February 23rd, 2012
Quite often I receive e-mails asking how one might get into clockmaking. My typical response, is to direct them to a couple of books that they can buy. These two texts give a step by step process to build a clock, which in turn gives an idea of what tooling, materials, and hours are needed. From there, it’s easier to decide if it’s worth the leap.
The book I followed to complete my first clock was by W.R. Smith, and was titled “How to make a skeleton wall clock”. It’s not a hardcover, and it’s not in color. In fact it’s bound with one of those tube-like plastic d.i.y. bindings, and it cost $45. It is, however, more than worth it. The pages in that book are saturated with clockmaking techniques that are gold to someone starting out. The other book that I recommend, which is quite similar in concept, is by John Wilding. Its titled “How to make an 8 day weight driven wall clock”. This one is also very easy for a beginner to understand. It’s less specific, but that’s what I like about it. It offers different ways to approach the exact same things executed in Smith’s book. Comparing the two as I went along sometimes helped get a more complete picture of what I was making.
I should add, that I deviated quite a bit from their designs to make “No.1″ as you see it in the gallery of this site. The concept, and visual idea for what I do now came before I learned how to make clocks; therefore a traditional look never crossed my mind. Many of the mechanical techniques that I use are unorthodox as well, born from the demands of this non-traditional aesthetic. I’ve sort of bullied the rules around, because I needed to know how far I could push things. If you’re going to design your own clock works, and you decide to veer from the beaten horological path, you’ll have to decide how much work you’re willing to risk on a design that may not tick.

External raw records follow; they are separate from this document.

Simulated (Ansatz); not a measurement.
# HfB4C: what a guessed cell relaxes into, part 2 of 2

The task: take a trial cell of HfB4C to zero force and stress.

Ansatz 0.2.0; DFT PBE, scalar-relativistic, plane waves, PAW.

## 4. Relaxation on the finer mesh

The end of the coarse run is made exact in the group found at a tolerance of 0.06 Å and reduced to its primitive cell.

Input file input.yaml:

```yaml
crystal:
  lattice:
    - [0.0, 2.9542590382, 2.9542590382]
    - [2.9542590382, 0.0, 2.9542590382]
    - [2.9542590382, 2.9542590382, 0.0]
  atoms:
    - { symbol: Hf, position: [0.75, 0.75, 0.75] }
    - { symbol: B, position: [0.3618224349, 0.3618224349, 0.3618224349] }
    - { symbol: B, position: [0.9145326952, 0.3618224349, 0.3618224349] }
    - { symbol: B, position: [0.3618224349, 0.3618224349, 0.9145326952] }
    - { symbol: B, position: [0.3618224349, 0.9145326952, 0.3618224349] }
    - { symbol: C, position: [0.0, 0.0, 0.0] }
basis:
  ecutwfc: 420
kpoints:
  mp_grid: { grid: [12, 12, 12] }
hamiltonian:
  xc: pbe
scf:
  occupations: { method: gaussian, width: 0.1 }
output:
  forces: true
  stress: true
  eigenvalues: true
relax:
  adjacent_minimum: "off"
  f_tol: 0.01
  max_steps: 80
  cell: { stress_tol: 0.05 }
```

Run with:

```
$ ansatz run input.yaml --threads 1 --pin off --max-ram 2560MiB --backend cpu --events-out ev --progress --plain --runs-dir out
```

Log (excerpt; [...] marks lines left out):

In creating my limited group of mechanical strange-works, I’ve seen the whole spectrum; from success to heart breaking failure. I’ve had pieces that are accurate within seconds a week, and I’ve had pieces that are off over a minute a day. I even had one that kept stopping, and never quite worked at all. For me, as long as I don’t pull any punches visually, and I learn something from each piece, it’s a success.